Empty vessels make the most noise. Thursday, 16th Week in ordinary time – Matthew 13:10-17

Empty vessels make the most noise. That’s a saying I grew up with and if you have never heard that one before, then you don’t celebrate my generation and the many such interesting idioms we were brought up on. Of course, not all of them were factually true but we knew what it meant and they sent home the desired message.

It seems like Our Lord has this idiom at the back of his mind even though this idiom dates back to the 1400s when the vessel concerned was a drinking vessel and the empty vessels were foolish or witless people.

Jesus has just concluded the first of the seven parables found in the thirteenth chapter of the Gospel of Matthew. The disciples ask Jesus why he speaks to a certain ‘THEM,’ when he uses parables to communicate his message. While I will address who the ‘them’ is, it would be good to hypothesize what was behind this rather curious question. Perhaps to the mind of the disciples, the presentation of the parable of the ‘soil’ (read yesterday’s reflection) could have been presented in a more scholarly way as the rabbis did. Perhaps, Our Lord could have just dropped the storytelling and gotten to the heart of the matter.

In all probability, the disciples were refereeing to the Pharisees of chapter twelve as the ‘them’ in verse ten. Their question to Jesus would read, “Why do you speak to the Pharisees in parables?” The answer of Jesus fits in better if we safely assume the ‘them’ to be the Pharisees and this is with good reason, especially when we read this chapter with the attacks on Jesus by the Pharisees in chapter twelve.

It is to the simple and worldly unwise that Jesus has given the secrets of the kingdom of heaven. If you have any difficulty believing this then all you have to do is to search the annals of history to see that this is a fact. From the apparitions in Fatima to the ones in Velankanni. From the Popes who sit on the throne of Peter to this author who could not pass his standard seven math examination. God has chosen those who are considered foolish in the eyes of the world and made them his witnesses.

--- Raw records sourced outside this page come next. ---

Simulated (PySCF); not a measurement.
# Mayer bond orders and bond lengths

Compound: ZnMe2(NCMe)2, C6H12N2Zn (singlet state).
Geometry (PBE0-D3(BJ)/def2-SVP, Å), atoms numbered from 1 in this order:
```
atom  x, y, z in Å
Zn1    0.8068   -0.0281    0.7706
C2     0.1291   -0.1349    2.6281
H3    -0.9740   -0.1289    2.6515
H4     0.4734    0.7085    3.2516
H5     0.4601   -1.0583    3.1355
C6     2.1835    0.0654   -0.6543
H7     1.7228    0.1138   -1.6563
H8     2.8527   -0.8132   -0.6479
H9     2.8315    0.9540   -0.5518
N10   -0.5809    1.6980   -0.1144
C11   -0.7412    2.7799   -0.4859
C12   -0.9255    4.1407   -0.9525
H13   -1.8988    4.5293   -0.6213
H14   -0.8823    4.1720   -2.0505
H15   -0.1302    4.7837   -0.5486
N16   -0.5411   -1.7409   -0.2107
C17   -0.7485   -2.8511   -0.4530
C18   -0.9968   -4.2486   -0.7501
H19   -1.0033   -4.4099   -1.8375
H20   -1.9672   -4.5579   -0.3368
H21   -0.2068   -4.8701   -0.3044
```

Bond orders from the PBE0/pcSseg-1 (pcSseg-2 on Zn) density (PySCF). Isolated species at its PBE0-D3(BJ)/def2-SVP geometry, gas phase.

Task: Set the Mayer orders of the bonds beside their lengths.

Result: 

Christ is unsympathetic in his criticism of the Pharisees. They have not and will not receive the secrets of the kingdom. They may claim to have ‘knowledge’ but that it seems is a figment of their imagination for they ‘do not know the scriptures nor the power of God.” (Matthew 22:29). Christ is emphatic when he describes these ‘empty vessels’ who know (have) nothing and to add insult to injury he will take away even that nothing from them. (13:12)

It is not without reason that Christ takes on the Pharisees. These were the ‘separated ones;’ the religious elite who set themselves as desirous of being pushed to a higher calling. What they ended up being is not righteous but self-righteous. Christ now lays the charges, “seeing (the works he has done) they do not perceive (who he is) and hearing (his words) they do not listen. They can hear but chose not to listen. This was a conscious decision that they made and not their inability to understand and for this they are culpable.

The joy of presenting the simplicity of the faith in a down-to-earth manner was beneath the Pharisees who were lost in theological jargon and a world of traditions. The simple parables of Jesus which contained the secrets of the kingdom were all too quickly rubbished as gibberish by the Pharisees but was not lost on the simple-minded.

Christ continues to speak to us! While theologians have their places in their hallowed study halls of technicality and hair-splitting definitions of the faith and scripture, Our Lord is often heard the loudest by a humble preacher who speaks from his heart and wins over a sinner for heaven.